Look where the big game turned up

For ages, hunters emptied their wallets chasing big game all over the world. This year they turn their attention to that fabled land of pronghorns and wapiti—the U.S.
September 23, 1962

Early next month a group of 25 sportsmen will board a transatlantic jet for the first leg of a big-game hunting safari. Their destination is not Africa, India or any of the other fabled shooting grounds of the world. These hunters are Germans, Frenchmen, Italians, Britishers, and they will be bound for the U.S.

There is nothing new about Europeans spending their holidays in the U.S., but this will mark the first year when wild animals in the U.S. became a tangible tourist attraction.

A major domestic attraction, too. Surprised hunters are beginning to find targets that never used to be there right in their own backyards and are discovering signs of still more just over the hedgerow. Some species that were threatened with extinction 50 years ago are not only holding their own but show bigger and healthier populations than ever before. Others, like the whitetail deer, now populate areas well beyond their native range, often in numbers large enough to be a nuisance. Animals like the bison and bighorn sheep, heavily protected a decade ago, are legitimate game as increased herds prompt increased harvests. This fall hunters in the U.S. will enjoy more hunting for a larger variety of game than ever before.

Deer hunters in particular can look forward to plenty of meat in the freezer. A national survey just completed by Dr. Edward Kozicky of the Olin Mathieson Conservation Department indicates that deer populations across the nation have reached unprecedented modern peaks and show no signs of going anywhere but up. From Hawaii to Maine, deer hunting forecasts read like rave notices.

Whitetail populations, which broke records in 1961, are still breaking them in '62. Twenty-nine states in the white-tail's 45-state range report major herd increases; 14 have maintained last year's highs, and only two states, Connecticut and N.J., note decreased populations. In spite of this, New Jersey predicts good hunting this season.

The most significant indications of the whitetail boom are in the south, where a solid block of states from Louisiana and Arkansas to the Carolinas and Florida report major increases in annual harvests during the past decade. In 1951 hunters bagged 5,000 deer in Arkansas; last year they took home 20,000. In Virginia the 1951 harvest of 7,500 jumped to just under 33,000 last season.
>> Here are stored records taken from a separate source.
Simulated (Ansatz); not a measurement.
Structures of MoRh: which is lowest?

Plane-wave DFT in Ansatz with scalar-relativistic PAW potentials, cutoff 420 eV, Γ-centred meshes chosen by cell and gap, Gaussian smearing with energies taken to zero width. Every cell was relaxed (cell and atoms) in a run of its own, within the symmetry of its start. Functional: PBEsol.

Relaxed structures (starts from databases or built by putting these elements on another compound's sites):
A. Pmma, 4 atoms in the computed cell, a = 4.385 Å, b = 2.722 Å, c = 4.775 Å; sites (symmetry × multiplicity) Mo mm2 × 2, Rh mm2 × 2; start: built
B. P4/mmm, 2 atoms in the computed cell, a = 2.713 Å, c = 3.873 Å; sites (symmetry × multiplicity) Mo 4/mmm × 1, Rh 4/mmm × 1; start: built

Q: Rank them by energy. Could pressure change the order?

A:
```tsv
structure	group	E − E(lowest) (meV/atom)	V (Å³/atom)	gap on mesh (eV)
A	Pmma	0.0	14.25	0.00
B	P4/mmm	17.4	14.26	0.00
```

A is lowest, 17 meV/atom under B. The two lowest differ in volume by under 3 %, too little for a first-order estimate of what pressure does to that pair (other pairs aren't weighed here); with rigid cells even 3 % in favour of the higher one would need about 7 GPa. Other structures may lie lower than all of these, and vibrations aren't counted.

The story in the Middle West is the same. West of the Rockies, where the whitetail shares its range with the mule deer, populations are so high that Montanans can take two deer in some areas, and hunters in Idaho as many as five. With about 170,000 hunters expected in Idaho alone this season, the result could be a record deer harvest. But most of those hunters will be after even bigger game. The real attraction in Idaho, and in much of the West, is not deer but a variety of other animals that are as spectacular as the countryside.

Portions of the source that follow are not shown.